Box

Box Cloud Storage Connector #

Register Box Connector #

curl -XPOST "http://localhost:9000/connector/" -d '{
    "name": "Box Cloud Storage Connector",
    "description": "Index files and folders from Box, supporting both Free and Enterprise accounts with multi-user access.",
    "icon": "/assets/icons/connector/box/icon.png",
    "category": "cloud_storage",
    "path_hierarchy": false,
    "tags": [
        "box",
        "cloud_storage",
        "file_sharing"
    ],
    "url": "http://coco.rs/connectors/box",
    "assets": {
        "icons": {
            "default": "/assets/icons/connector/box/icon.png",
            "bookmark": "/assets/icons/connector/box/bookmark.png",
            "boxcanvas": "/assets/icons/connector/box/boxcanvas.png",
            "boxnote": "/assets/icons/connector/box/boxnote.png",
            "docx": "/assets/icons/connector/box/docx.png",
            "excel-spreadsheet": "/assets/icons/connector/box/excel-spreadsheet.png",
            "google-docs": "/assets/icons/connector/box/google-docs.png",
            "google-sheets": "/assets/icons/connector/box/google-sheets.png",
            "google-slides": "/assets/icons/connector/box/google-slides.png",
            "keynote": "/assets/icons/connector/box/keynote.png",
            "numbers": "/assets/icons/connector/box/numbers.png",
            "pages": "/assets/icons/connector/box/pages.png",
            "pdf": "/assets/icons/connector/box/pdf.png",
            "powerpoint-presentation": "/assets/icons/connector/box/powerpoint-presentation.png"
        }
    },
    "processor": {
        "enabled": true,
        "name": "box"
    }
}'

Use the Box Connector #

The Box Connector allows you to index files and folders from Box cloud storage with support for both Free and Enterprise accounts.

Features #

  • Dual Account Support: Works with both Box Free Account and Box Enterprise Account
  • Multi-User Access: Enterprise accounts can index files from all users
  • Hierarchical Structure: Maintains original folder structure with path hierarchy
  • Automatic Token Management: Built-in token caching and auto-refresh
  • Recursive Folder Processing: Automatically processes all subfolders
  • Enterprise User Categorization: Files from different users are properly categorized
  • Metadata Extraction: Extracts comprehensive file and folder metadata
  • Pipeline Integration: Full pipeline-based architecture for efficient syncing

Account Types #

Box Free Account #

Authentication: OAuth 2.0 Refresh Token Flow

  • Access Scope: Current authenticated user’s files only
  • Token Management: Backend automatically obtains and saves refresh_token through OAuth flow
  • OAuth Flow: Built-in OAuth flow via UI endpoints - no manual token configuration needed
  • Use Case: Personal file indexing

Box Enterprise Account #

Authentication: OAuth 2.0 Client Credentials Flow

  • Access Scope: All users' files in the enterprise
  • Multi-User Support: Automatically fetches files from all enterprise users
  • Use Case: Organization-wide file indexing

Setup Box Application #

Before using this connector, you need to create a Box application and configure OAuth2.

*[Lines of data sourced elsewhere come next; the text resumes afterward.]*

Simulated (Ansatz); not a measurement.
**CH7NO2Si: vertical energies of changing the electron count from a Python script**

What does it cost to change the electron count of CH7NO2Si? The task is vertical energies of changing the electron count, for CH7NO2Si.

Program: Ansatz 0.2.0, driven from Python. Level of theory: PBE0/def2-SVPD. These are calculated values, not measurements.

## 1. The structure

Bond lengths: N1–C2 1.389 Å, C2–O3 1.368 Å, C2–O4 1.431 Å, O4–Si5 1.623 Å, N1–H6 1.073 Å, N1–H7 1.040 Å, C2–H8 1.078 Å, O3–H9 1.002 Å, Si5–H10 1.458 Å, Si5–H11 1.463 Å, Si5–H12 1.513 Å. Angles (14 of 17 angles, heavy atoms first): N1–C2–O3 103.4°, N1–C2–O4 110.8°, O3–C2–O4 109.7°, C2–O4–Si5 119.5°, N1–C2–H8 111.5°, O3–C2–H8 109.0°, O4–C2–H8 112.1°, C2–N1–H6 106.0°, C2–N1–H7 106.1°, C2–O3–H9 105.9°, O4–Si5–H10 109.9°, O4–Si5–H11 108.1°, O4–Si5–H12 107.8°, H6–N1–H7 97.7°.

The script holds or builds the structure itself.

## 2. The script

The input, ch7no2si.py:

1. Create a Box Application #

  1. Visit Box Developer Console

  2. Create New App

    • Click “Create New App”
    • Choose “Custom App”
    • Select authentication method:
      • For Free Account: Choose “Standard OAuth 2.0 (User Authentication)”
      • For Enterprise Account: Choose “OAuth 2.0 with JWT (Server Authentication)” or “Server Authentication (with Client Credentials Grant)”
  3. Configure Application

    • Enter application name
    • Enter application description
    • Configure redirect URI (if using OAuth flow for token generation)
  4. Get Credentials

    • Copy Client ID from Configuration page
    • Copy Client Secret from Configuration page
    • For Enterprise: Copy Enterprise ID from Admin Console

2. Required Scopes #

For proper functionality, the Box application needs:

For Free Account:

  • Read files and folders
  • User information

For Enterprise Account:

  • Manage users
  • Manage enterprise content
  • Read all files and folders

3. Application Approval #

  • For Enterprise accounts, the application must be approved by Box administrator
  • Ensure the application is published and authorized

Access Connector Settings #

  1. Navigate to the Data Sources section in your Coco dashboard
  2. Create a new data source or edit an existing Box data source
  3. Configure the required credentials based on your account type

⚠️ Important: Before you can use the Box connector, you must configure the following required parameters based on your account type:

For Box Free Account:

  • is_enterprise: Set to “box_free” (or omit, defaults to “box_free”)
  • client_id: OAuth2 client ID from your Box application
  • client_secret: OAuth2 client secret from your Box application
  • refresh_token: Automatically obtained and saved by backend through OAuth flow - you do NOT need to configure this manually

For Box Enterprise Account:

  • is_enterprise: Set to “box_enterprise”
  • client_id: OAuth2 client ID from your Box application
  • client_secret: OAuth2 client secret from your Box application
  • enterprise_id: Your Box Enterprise ID

Datasource Configuration #

Box Free Account Example #

Using OAuth Flow (Required)

  1. Configure the connector with client_id and client_secret in connector settings
  2. Use the OAuth flow via UI: Navigate to connector detail page and click “Connect”
  3. The backend will automatically:
    • Exchange authorization code for access and refresh tokens
    • Save refresh_token to the datasource configuration
    • Create the datasource with proper configuration

Note: For Free Account, refresh_token is automatically obtained and saved by the backend through the OAuth flow. You do NOT need to manually configure or provide refresh_token. Simply use the OAuth flow via the UI.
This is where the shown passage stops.